Section 6: Making of order

21.Section 6 sets out the circumstances in which confiscation orders under Part 2 of the Act can be made. Confiscation orders may only be made in the Crown Court; the limited power of the magistrates’ court under earlier confiscation legislation to make a confiscation order is abolished. Under the Act, a confiscation order may be made following any conviction in the Crown Court or the magistrates’ court. Where the conviction takes place in the magistrates’ court, a confiscation order can only be made if the defendant is either committed to the Crown Court for sentence or committed to the Crown Court for sentence and confiscation under the new power created in the Act (see section 70). The confiscation procedures are mandatory: the Crown Court must go through them where asked to do so by the prosecutor or the Director of the new Agency.

22.Section 6 also makes clear the nature of a confiscation order under the Act. It is an order to a convicted defendant to pay a sum of money representing the defendant’s benefit from crime. The approach of the Act to confiscation therefore reflects that adopted by the existing legislation.

23.Section 6 also makes it clear that Part 2 provides for confiscation of the defendant’s benefit from either his “general criminal conduct” or his “particular criminal conduct”. General criminal conduct means any criminal conduct of the defendant’s, whenever the conduct occurred (see section 76) and whether or not it has ever formed the subject of any criminal prosecution. Particular criminal conduct means the offences of which the defendant has been convicted in the current proceedings, together with any taken into consideration by the court in passing sentence (again, see section 76). So general criminal conduct includes particular criminal conduct.

24.Confiscation is by reference to the defendant’s benefit from his general criminal conduct where he is identified by the court on conviction as having a criminal lifestyle. This is determined by reference to the nature of the offence or offences of which he has been convicted in the current proceedings or certain previous proceedings. The offences in question are specified in section 75, read in conjunction with Schedule 2. If the court decides that the defendant does not have a criminal lifestyle, confiscation is by reference to his benefit from his particular criminal conduct.

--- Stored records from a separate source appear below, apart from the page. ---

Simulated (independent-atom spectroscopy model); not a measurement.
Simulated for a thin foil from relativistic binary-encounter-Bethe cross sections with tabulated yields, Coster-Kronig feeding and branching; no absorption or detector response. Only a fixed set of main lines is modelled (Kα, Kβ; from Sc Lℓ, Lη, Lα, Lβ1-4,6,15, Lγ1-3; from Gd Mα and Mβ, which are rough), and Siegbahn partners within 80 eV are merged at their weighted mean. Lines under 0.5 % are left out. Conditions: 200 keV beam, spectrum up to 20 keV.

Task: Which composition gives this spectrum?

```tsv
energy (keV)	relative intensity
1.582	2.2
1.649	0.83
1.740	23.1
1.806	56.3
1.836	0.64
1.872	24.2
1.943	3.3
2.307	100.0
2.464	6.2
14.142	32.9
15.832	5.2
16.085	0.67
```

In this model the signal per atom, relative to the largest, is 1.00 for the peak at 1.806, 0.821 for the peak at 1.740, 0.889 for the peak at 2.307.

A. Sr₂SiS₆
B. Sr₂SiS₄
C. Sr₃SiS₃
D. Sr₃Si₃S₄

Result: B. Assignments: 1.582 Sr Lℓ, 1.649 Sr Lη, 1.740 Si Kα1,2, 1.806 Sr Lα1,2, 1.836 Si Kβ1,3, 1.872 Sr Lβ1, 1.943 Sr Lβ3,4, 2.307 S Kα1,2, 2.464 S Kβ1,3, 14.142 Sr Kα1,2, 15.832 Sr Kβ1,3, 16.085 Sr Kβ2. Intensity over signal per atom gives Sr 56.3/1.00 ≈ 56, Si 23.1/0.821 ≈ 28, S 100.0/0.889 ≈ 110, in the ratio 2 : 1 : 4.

Section 7: Recoverable amount

25.Section 7 specifies how the amount recoverable under a confiscation order is to be calculated. The method of calculation is much the same as in the existing confiscation statutes. The amount is the amount of the defendant’s benefit from either his general criminal conduct or his particular criminal conduct (as the case may be), unless the amount available for confiscation is considered by the court and found to be less than the benefit in question, in which case the order must be made in that lesser amount. The amount available for confiscation is described as the available amount (equivalent to the term “the amount that might be realised” in the earlier confiscation legislation) and the amount actually ordered to be confiscated as the recoverable amount (equivalent to “the amount to be recovered” in the earlier confiscation legislation). Subsection (2) affirms a line of case law to the effect that the burden is on the defendant to show that the available amount is less than the benefit and to show the extent of the available amount. Where the court decides the available amount (and it will only do so at the defendant’s request), subsection (5) requires it to include a statement of its calculations in the confiscation order. This is intended to assist enforcement by alerting the enforcing authorities to the property available for confiscation.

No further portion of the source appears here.